The Anthology Film Archives, located in a cavernous, run-down former New York City courthouse, houses more than 60,000 films spanning a century of international film-making. The esteemed institution and its sprawling collection are mostly the work of one man.

Although he is often called the godfather of American avant-garde filmmaking, Jonas Mekas was born in Lithuania in 1922. He spent the last year of the Second World War in a German forced-labor camp, and moved to the United States in 1949.

At age 27, in a settlement for displaced persons, he discovered a love for film.

"When the Soviets came to Lithuania, we saw only Russian propaganda films, then the Germans came, and we saw a different set of propaganda movies," he said. "Only when I came to New York did I have a chance to see what can be called, 'the art of cinema'."

So inspired was he by his newfound passion, that he felt the need to share it with others. He screened his first film in New York City, not far from where the Anthology Film Archives is now located, in 1951. The film was Kenneth Anger's Fireworks, and the screening began a 50 year crusade to find larger audiences for avant-garde, independent, and foreign films.

In 1970, Mr. Mekas founded the Anthology Film Archives. The AFA, which has two movie theaters in addition to its vast library, presents three programs a day and sells 50,000 tickets a year.

The programs include new works and retrospectives of major independent filmmakers, as well as the Essential Film Repertory, a continuously evolving collection of films the organizers believe to be the world's most important and influential.

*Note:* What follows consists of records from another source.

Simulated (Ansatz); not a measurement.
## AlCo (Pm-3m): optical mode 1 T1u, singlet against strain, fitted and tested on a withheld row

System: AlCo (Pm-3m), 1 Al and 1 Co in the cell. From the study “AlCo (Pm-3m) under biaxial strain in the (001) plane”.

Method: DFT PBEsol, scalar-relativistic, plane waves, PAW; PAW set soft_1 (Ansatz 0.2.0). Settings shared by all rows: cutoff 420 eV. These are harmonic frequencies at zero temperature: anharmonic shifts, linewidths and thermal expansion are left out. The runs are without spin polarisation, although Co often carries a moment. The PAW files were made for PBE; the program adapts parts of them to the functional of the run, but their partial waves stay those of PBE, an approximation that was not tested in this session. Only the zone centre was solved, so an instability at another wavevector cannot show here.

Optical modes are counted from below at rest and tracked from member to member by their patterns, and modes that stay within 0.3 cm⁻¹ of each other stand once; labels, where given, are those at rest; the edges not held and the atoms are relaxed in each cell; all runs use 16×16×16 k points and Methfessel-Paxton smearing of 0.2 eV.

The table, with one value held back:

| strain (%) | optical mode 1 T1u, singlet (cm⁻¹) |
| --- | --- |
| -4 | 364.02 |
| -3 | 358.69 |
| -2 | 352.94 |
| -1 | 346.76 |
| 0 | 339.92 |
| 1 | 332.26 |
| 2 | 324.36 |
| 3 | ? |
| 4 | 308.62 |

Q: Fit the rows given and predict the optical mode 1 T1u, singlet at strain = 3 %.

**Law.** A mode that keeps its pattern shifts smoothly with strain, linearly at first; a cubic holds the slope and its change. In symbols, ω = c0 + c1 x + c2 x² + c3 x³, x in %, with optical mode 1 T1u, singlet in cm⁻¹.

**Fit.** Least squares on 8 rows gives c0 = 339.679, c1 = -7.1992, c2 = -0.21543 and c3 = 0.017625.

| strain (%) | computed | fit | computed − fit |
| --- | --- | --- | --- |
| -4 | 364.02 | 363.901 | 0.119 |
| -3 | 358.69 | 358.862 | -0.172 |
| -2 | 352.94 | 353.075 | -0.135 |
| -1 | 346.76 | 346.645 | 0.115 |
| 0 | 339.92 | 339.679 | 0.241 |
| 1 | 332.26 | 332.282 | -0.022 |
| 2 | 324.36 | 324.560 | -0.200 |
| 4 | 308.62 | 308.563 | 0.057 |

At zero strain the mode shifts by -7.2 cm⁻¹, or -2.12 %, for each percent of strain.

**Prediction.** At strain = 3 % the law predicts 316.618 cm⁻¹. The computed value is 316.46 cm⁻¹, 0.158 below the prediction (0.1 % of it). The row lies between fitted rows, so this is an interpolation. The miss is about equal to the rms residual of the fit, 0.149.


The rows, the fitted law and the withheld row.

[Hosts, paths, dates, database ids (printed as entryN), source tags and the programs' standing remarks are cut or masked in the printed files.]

AFA exhibition coordinator John Mhiripiri says the theaters are usually as crowded as the local movie houses showing first-run Hollywood films.

"Anthology's identity is grounded in the avant-garde and non-commercial cinema, and that is what people will come here for," he said. "We can show a program from our Essential Cinema collection Joseph Cornell or Stan Brackhage or Harry Smith, and we can sell it out. Or the Dada films from the '20s, by Man Ray and people like that. And that is really rewarding because that is what we are all about."

The AFA is also about film preservation. Film shrinkage, color fading, and chemical disintegration threaten most every film print on its shelves. Michael Friend, a film preservationist who works with Mr. Mekas and the AFA, says that the need for preservation is reaching a crisis point.

"We are coming to the end of the era of film as a normal production medium," he said. "When you lose a medium, whether it is Technicolor, or magnetic soundtrack, or black and white panchromatic or nitrate based, you have to transfer everything to a new medium. The challenge is to find the proper materials and to find a way to emulate the original qualities of film in this new medium, and to keep film alive as it originally was."

Mr. Friend explains that while it is easy to find money to preserve films like The Godfather and Casablanca, securing funding to preserve relatively obscure films like those housed in the AFA is a constant battle. But, he says, it is a battle that must be waged.

"This building contains one of the greatest intellectual treasures of the western world. And most people do not even dream of that," Mr. Friend said. "They walk down the street and pay $10 to see a new Hollywood movie when here, you have these brilliant intellectual works of art that are one of the greatest repositories of American achievement. Rock videos were originally created by the kinds of artists that Jonas Mekas collected. People like Kenneth Anger and Harry Smith and so on. The idea of visual music came out of this tradition. This is where the ideas are."

For Archives director Jonas Mekas, who is also a film-maker, the issue remains simple, and unchanged even after a half-century. He just wants people to see and experience everything that the world of film has to offer, not just the big, commercial films.

"In the old days, when people used to make dangerous travels into Asia and to various countries to bring something, some spices, some perfumes, something different that we local people in Europe did not have," Mr. Mekas said. "They made those trips and brought back those very special things that enriched their lives, their whole civilization and culture. If we cut out from classical Europe what came from Asia and Africa, European civilization and culture would not be what it is. The same is true here. We are losing a lot by not being familiar with the cinema of other countries. We are depriving ourselves."

Mr. Mekas says the Anthology Film Archives hopes to begin construction on a new, $3 million state-of-the-art library next year. When that is done, he says the many films relegated to the boxes that clutter AFA hallways will finally get the shelf-space they deserve.